Sound Decisions: Data Scraping and Cleaning 🎧
Lately, I’ve been on the hunt for a new pair of headphones. Instead of spending countless hours searching online for the best pair, I decided to put my data science skills to good use!
To begin, I scraped data from Amazon to create a dataset of headphone products that I could analyse to find the perfect pair.
In this blog post, I’ll share how I tackled web scraping, discuss why it’s such a valuable tool and explain the steps I took to clean the data. This will be the first post in a series where I’ll be sharing my journey in finding the perfect headphones.
Web Scraping
Web scraping is a method used to automatically collect or ‘scrape’ data from websites. It involves writing scripts to extract specific information from websites allowing users to create custom dataset tailored to their needs.
While I’ve used many datasets from Kaggle to build my portfolio, I have come to recognise the importance of collecting my own data. Not only does it offer greater flexibility for projects, like this one, but it also has been a great way to get hands-on experience with real-world data!
How To Web Scrape
Step 1: Assess Robots.txt
The first step in web scraping is to assess the robots.txt file of the website you plan to scrape from. This file outlines the permissions for what can and cannot be scraped, helping you avoid any violations.
To access the robots.txt file, simply go to the base URL of the website and append /robots.txt
, like this:
After reviewing the file for Amazon, scraping individual customer reviews was not allowed. This slightly changed the scope of my project since I initially was planning to carry out sentiment analysis on those reviews.
Step 2: Define Base URL
Next, navigate to the specific URL to scrape from. For this project, I focused on the search results for ‘adult headphones’.
https://www.amazon.co.uk/ URL of home page
s?keywords=adult+headphones: Search results for ‘adult headphones’
i = electronics: Searching within the ‘Electronics’ category.

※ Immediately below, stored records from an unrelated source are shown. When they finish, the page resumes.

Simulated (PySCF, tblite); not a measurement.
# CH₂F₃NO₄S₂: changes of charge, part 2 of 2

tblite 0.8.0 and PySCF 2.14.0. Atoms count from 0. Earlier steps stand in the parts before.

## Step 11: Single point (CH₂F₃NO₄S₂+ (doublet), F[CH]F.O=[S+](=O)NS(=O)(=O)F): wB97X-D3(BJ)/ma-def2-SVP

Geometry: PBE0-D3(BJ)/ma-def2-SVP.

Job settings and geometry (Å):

page= Amazon displays a large number of results and not all of them appear on a single page. To handle this, I add page= to the URL, which I will specify later when scraping.
Step 3: Scrape!
To begin, I loop through the pages until I reach a predefined limit, which I set using the variable num_pages
. For each page, I append the current page number to the base URL. This allows me to construct the URL for each specific page I want to scrape. I also included print statements to track the progress of the scraping.
I then define headers to mimic a request from a web browser. Without these headers, Amazon’s server may block the request, as it can detect automated scraping attempts.
If the request is successful, begin reading the content using the BeautifulSoup package. This library allows you to navigate and extract data from the page’s HTML.
To scrape on the products returned by the search, you need to specify which HTML elements BeautifulSoup should read. This requires inspecting the webpage to identify the elements that hold product information.
For example, by using Inspect Element, I found the div containing the search results:
Next, I use .findall
from BeautifulSoup to find all div elements with a data-component-type attribute that identifies them as search result items. This is where all the product information is stored.
The following code loops through each headphone in all_headphones and extracts the following:
To gather the HTML elements for the information I wanted to extract, I again used Inspect Element. By right-clicking on specific items like product descriptions, prices and ratings, I identified the relevant HTML tags and classes.
Step 4: Store the scraped data
I used a dictionary to store all the information I wanted in my dataset:
Step 5: Time delay
When scraping data, it’s best practice to introduce a time delay between each request (in this case, after each page) to avoid overloading the server. This delay also helps the web scraping script mimic more human behaviour—such as taking time to browse.
Step 6: Exporting results to CSV
Once done, I create a dataframe using the dictionary I created and export this dataframe to a CSV ready for cleaning.
Data Cleaning
Once data has been scraped from a website like Amazon, the raw data is often messy and requires cleaning before any analysis to ensure insights are accurate and reliable.
First, I checked for missing values and duplicates in the dataset. I removed any duplicates and incomplete rows to ensure a complete dataset.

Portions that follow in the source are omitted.